Friday, August 18, 2006

Friday's star formation

I missed some talks in the morning, but sleep is important, too. I came in time for the last three talks of S237 on "Triggered Star Formation in a Turbulent ISM" and all three were interesting.

C. Norman was talking about his theoretical work on disk simulations and what struck me a little was that people have enough confidence in the simulations being a good approximation for the real world, to do physics with "observations" on the simulated world and derive properties and laws from there. Of course, this is tempting since one has complete control over the simulation and can get much better "data" than in the real world. There are tons of arguments and tests that reassure and convince people that this really works and, indeed, why should a program that implements a well-understood physical process fail, except for (also well-understood) limitations like resolution and other approximations. But still, if one could observe it, one would not need simulated data, so since we cannot, there is also a lack in testing the simulations to the real world.

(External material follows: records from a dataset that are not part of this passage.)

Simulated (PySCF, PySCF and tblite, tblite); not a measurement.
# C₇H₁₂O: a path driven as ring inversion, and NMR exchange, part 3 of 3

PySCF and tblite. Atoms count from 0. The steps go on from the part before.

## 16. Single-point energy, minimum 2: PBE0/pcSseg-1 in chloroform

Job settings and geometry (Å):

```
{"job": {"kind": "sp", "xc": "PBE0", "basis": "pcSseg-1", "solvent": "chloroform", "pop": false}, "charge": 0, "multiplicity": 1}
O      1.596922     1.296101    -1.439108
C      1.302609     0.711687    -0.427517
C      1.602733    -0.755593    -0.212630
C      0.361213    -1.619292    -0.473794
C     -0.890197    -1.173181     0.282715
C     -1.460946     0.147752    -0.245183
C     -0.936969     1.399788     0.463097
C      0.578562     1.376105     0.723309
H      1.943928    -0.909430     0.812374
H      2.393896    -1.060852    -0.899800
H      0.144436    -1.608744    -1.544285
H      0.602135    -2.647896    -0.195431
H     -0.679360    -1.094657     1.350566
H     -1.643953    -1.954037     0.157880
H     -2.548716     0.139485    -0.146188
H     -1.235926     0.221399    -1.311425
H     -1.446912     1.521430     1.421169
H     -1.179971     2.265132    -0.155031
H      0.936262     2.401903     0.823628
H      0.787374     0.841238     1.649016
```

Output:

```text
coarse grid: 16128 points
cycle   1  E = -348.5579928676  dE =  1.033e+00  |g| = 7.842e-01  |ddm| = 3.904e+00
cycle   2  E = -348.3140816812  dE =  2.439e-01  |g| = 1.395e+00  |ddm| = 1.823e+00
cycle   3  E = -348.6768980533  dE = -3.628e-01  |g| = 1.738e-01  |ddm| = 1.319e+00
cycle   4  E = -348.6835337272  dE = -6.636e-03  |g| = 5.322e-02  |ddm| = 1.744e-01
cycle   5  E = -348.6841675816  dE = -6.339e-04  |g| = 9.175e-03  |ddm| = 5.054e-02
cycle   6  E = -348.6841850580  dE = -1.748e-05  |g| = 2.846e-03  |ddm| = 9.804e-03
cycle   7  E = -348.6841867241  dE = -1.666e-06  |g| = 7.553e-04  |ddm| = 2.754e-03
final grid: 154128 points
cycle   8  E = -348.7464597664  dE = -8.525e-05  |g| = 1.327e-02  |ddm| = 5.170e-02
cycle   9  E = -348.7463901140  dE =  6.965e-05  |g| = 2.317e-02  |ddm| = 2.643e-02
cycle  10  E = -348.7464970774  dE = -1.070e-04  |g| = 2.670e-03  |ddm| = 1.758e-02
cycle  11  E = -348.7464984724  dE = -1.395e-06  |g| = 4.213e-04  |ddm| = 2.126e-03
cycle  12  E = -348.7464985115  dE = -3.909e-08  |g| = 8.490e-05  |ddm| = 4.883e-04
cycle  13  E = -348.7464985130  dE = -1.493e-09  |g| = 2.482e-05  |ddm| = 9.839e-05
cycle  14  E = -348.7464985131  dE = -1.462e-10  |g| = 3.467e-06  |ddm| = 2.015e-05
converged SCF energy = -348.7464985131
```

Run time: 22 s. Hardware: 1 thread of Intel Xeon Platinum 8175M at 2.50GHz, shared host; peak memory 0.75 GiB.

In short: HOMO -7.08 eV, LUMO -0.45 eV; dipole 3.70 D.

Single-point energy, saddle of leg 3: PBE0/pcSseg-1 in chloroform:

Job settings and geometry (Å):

Using the density distribution function of the ISM (log-normal except at very low densities) and a scaling relation for the critical density where SF sets in, Norman showed an alternative to the Schmitt-law (also called Kennicutt-law) that has a more shallow slope and flattens out at high gas surface densities. The observed slope then has to be understood by a change in SF-efficiency, which offset the model with respect to each other. Since the observed correlation is very tight, this would mean that also SFE correlates tighly with gas density.

The next speaker, M. Krumholtz, started from simple arguments to understand why SF is so inefficient in the sense that the SFR would be 50 higher (both in the Milky-Way and in extreme cases like Arp220) if all the molecular clouds that are present would collapse and form stars. I cannot reproduce the whole line of argument now, but he also used the density distribution (depending on mass and virial parameter) in the turbulent medium and integrated over the region above the critical value to get SFRs which fell into the observed regime. This could be tested, if the census of molecular clouds in nearby galaxies would stretch to smaller masses, by simply comparing the predicted SFR as derived from the molecular gas content with the observed one.

The last talk and summary of this symposium was given by B. Elmegreen and he again stressed the importance of turbulence for SF, instead of the older picture of monolithic collapse of a molecular cloud.

In the afternoon, there will be a "poster session", which basically means that everyone who has a poster, stands by it to answer the questions of the people coming by. The problem is that, although not all have posters, many do and one has to find the balance to also look at the other posters and talk to the author, but that won't work if they just do the same thing. Surprisingly, it always works out somehow anyway and I am happy that they scheduled this also for S235 for which no poster session was planned initially.